| > 1) Having looked at index.txt, and I see that it
> is not Unicode. Infact all the characters are
> ISO-8859-1.
> Is this a bug, or is it a known design feature?
This is a limit. The word database is really basic ; and
the htsindex.c contains these definitions:
#define
KEYW_ACCEPT "abcdefghijklmnopqrstuvwxyz0123456789-
_."
// Convert A to a, and so on.. to avoid case problems in
indexing
// This can be a generic table, containing characters that
are in fact not accepted by KEYW_ACCEPT
// MUST HAVE SAME SIZES!!
#define KEYW_TRANSCODE_FROM (\
"ABCDEFGHIJKLMNOPQRSTUVWXYZ"
\
"àâä" \
"ÀÂÄ" \
"éèêë" \
"ÈÈÊË" \
"ìîï" \
"ÌÎÏ" \
"òôö" \
"ÒÔÖ" \
"ùûü" \
"ÙÛÜ" \
"ÿ" \
)
#define KEYW_TRANSCODE_TO ( \
"abcdefghijklmnopqrstuvwxyz"
\
"aaa" \
"aaa" \
"eeee" \
"eeee" \
"iii" \
"iii" \
"ooo" \
"ooo" \
"uuu" \
"uuu" \
"y" \
KEYW_ACCEPT should be set to all valid characters for a
keyword (that is, adding characters 128-255) and
KEYW_TRANSCODE_FROM/KEYW_TRANSCODE_TO be set to ""

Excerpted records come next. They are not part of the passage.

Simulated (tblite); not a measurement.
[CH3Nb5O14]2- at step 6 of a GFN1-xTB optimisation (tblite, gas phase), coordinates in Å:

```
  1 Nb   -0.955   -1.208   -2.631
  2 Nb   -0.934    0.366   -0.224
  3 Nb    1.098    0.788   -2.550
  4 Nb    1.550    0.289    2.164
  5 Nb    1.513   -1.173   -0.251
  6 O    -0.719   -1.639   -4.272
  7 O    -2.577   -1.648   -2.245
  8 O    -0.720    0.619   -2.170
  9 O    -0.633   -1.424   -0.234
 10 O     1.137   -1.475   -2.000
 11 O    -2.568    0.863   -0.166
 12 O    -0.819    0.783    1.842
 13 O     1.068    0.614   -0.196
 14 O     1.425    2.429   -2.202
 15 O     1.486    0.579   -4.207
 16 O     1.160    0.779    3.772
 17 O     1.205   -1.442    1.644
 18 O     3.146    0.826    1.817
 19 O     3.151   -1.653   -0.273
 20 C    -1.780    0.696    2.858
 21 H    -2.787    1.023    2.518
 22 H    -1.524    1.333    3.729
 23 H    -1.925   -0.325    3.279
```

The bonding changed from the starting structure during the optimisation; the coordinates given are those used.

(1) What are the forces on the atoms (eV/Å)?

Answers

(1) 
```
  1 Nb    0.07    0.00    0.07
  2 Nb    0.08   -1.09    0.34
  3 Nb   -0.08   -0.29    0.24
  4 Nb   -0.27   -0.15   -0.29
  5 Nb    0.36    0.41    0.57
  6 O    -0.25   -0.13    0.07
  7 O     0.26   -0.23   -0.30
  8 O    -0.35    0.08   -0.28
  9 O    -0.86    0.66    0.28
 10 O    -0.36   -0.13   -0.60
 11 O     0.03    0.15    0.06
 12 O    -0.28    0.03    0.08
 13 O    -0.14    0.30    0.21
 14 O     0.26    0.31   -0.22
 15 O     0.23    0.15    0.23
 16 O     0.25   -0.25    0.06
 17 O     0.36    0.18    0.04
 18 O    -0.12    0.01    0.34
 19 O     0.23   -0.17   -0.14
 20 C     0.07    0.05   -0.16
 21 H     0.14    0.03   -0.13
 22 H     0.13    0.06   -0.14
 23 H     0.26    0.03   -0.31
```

> 2) Is there a command-line setting to apply
> 'Word database' to other previously mirrored
> sites?
No. But you can activate the option and "continue an
interrupted mirror", operation which should be fast.
> Some of which was mirrored with HTTrack and
> some with others.(before HTTrack)?
For those mirrored without httrack: no.
| |